Can Your Company Afford to Become (Stay) a Public Company?……. Can It Afford Not To? – Part II

by Craig Butler on August 17, 2010

This article is the second in a series of two articles, the first of which originally appeared in the June 2010 issue of The Isolated Offering.  The first article (which can be found here: Click for Part I ) discussed the current financing opportunities that public companies have available over private companies, which is the primary reason many smaller companies are currently considering going public.  This second article takes a look at the costs for a private company to go public and then the cost of being a public company, so companies considering going public to take advantage of certain financing options can determine if the possible financing options are worth the price of being a public company.  It should be noted that these articles are not meant to encourage private companies to go public merely for the financing opportunities, nor is it meant to discourage companies wanting to go public from going public due to the costs involved, but are merely meant to inform companies in those situations so they can determine if becoming public company is worth the cost of being a public company.

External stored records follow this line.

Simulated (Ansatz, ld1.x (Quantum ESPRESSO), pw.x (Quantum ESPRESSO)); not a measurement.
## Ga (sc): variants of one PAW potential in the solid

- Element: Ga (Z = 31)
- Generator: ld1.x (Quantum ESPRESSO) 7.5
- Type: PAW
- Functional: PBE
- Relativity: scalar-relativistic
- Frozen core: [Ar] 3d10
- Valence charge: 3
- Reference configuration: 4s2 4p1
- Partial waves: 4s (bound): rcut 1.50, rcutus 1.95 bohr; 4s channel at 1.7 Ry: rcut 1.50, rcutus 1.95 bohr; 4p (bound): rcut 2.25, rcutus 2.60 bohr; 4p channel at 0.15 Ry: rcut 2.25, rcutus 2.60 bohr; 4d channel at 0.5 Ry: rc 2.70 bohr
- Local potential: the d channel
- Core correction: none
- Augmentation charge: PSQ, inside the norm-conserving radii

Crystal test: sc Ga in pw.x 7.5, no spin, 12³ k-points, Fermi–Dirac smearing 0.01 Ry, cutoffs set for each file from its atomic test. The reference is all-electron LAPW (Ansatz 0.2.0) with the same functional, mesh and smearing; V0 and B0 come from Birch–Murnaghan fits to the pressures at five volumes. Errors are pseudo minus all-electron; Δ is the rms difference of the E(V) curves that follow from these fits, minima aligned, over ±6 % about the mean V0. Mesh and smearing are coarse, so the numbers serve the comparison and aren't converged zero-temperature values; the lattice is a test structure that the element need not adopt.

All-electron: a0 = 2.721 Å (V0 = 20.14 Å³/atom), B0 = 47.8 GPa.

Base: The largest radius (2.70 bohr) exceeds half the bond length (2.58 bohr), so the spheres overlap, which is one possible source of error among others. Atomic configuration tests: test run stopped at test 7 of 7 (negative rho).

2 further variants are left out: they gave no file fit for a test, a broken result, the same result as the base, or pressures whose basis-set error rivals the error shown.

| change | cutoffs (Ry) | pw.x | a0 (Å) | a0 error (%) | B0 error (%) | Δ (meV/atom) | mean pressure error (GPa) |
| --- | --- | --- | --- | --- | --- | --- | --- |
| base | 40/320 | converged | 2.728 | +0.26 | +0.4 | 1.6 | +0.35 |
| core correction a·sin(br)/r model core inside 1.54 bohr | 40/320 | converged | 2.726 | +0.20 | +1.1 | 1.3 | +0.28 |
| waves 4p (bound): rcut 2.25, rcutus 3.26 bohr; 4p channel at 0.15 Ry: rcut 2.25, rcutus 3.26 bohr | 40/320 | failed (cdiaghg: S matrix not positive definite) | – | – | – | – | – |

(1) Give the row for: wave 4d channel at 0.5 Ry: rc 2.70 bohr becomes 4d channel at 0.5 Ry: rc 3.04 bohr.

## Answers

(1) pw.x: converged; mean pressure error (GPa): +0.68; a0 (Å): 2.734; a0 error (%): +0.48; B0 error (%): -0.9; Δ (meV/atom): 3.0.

          It should be noted the legal costs referred to in this article are the costs charged by The Lebrecht Group, APLC; the charges for the other services are estimates based on what we typically see in the space.  Certain charges, especially for audit fees, will differ depending upon the various factors, primarily the nature of the business of the company and the location of the business and its operations.

How much does it cost to go public?

For the purpose of this article, we are going to assume that companies are going public one of two ways, either a direct initial public offering (“Direct IPO”) or a reverse merger.  Under a Direct IPO a company with the requisite number of shareholders files its own registration statement with the SEC to register its common stock, then a 15c2-11 with FINRA to get on either the OTC Bulletin Board or another exchange, and then applies for DTC eligibility.  In a reverse merger a private company merges with an existing public company resulting in the private company becoming a publicly-traded company.  There are other ways to go public, such as an underwritten IPO (a traditional IPO), but since most smaller companies do not go public in these ways this article will only focus on the costs associated with the above two primary methods of going public.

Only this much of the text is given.